What Is Apache TinkerPop?
What is Apache TinkerPop?
Apache TinkerPop is a framework for graph computing.
It is designed as an abstraction layer over individual graph databases. Its goal is to provide a common way to operate a wide range of graph databases.
It already supports various cloud-based and open-source databases, including Neo4j, JanusGraph, Amazon Neptune, and Azure Cosmos DB.
The framework broadly consists of the following components:
- A Java-based Core API
- Gremlin, a graph traversal language
- Gremlin Server, which exchanges queries and data with clients
Graph traversal language: Gremlin
Gremlin is a language specialized for manipulating graph data structures. It serves a role similar to SQL in relational databases.
Gremlin makes it possible to write concise queries. Graphs can also be represented in an RDBMS, but expressing them in SQL often requires many JOINs and produces complex queries. Gremlin instead connects operations through method chains without JOINs, which improves readability.
The following compares a simple SQL query containing a JOIN with its Gremlin equivalent. Note that this is not a perfectly equivalent comparison because the data models differ.
SELECT Products.ProductName
FROM Products
INNER JOIN Categories
ON Categories.CategoryID = Products.CategoryID
WHERE Categories.CategoryName = 'Beverages'
g.V().has("name","Beverages").in("inCategory").values("name")
Gremlin libraries by language
Official libraries let applications written in Python, JavaScript, and other languages define Gremlin traversals.

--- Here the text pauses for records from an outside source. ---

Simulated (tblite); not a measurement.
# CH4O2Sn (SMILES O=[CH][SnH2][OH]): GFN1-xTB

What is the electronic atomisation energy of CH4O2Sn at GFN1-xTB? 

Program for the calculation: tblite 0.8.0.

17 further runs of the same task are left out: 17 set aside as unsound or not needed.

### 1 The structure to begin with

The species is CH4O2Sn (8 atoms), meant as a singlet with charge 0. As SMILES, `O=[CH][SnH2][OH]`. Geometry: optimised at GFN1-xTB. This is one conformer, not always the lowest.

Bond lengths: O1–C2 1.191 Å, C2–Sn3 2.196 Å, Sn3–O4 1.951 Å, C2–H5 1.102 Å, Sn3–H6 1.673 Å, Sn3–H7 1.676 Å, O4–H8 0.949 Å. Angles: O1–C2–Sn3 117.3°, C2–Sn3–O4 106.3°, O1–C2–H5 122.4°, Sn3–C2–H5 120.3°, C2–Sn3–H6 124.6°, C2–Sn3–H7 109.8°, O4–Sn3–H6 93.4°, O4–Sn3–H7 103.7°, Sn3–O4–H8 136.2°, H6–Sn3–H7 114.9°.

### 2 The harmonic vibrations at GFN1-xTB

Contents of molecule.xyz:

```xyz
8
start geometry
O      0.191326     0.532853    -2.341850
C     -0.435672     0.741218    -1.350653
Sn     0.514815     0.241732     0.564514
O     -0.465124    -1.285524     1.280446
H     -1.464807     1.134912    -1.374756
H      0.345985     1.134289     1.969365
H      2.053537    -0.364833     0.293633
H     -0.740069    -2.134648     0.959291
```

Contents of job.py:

- http://tinkerpop.apache.org/docs/current/reference/#gremlin-python
- http://tinkerpop.apache.org/docs/current/reference/#gremlin-javascript
- http://tinkerpop.apache.org/docs/current/reference/#gremlin-dotnet
Libraries for each programming language, such as Gremlin-Python and Gremlin-JavaScript, generally generate bytecode from traversals written in that language and send it to the JVM.
Relationship with Amazon Neptune
Amazon Neptune supports both Gremlin and SPARQL for queries. Gremlin will often be the natural choice. SPARQL resembles SQL in both its name and syntax.
SELECT DISTINCT ?name
WHERE {
?person v:label "person" .
?person v:age ?age .
?person e:created ?project .
?project v:name ?name .
?project v:lang ?lang .
FILTER (?age > 30 && ?lang == "java")
}
Gremlin is based on the property graph model of nodes, edges, and properties, whereas SPARQL is based on the triple-store model of subject, predicate, and object. Conceptually, Gremlin can therefore feel closer to graph theory.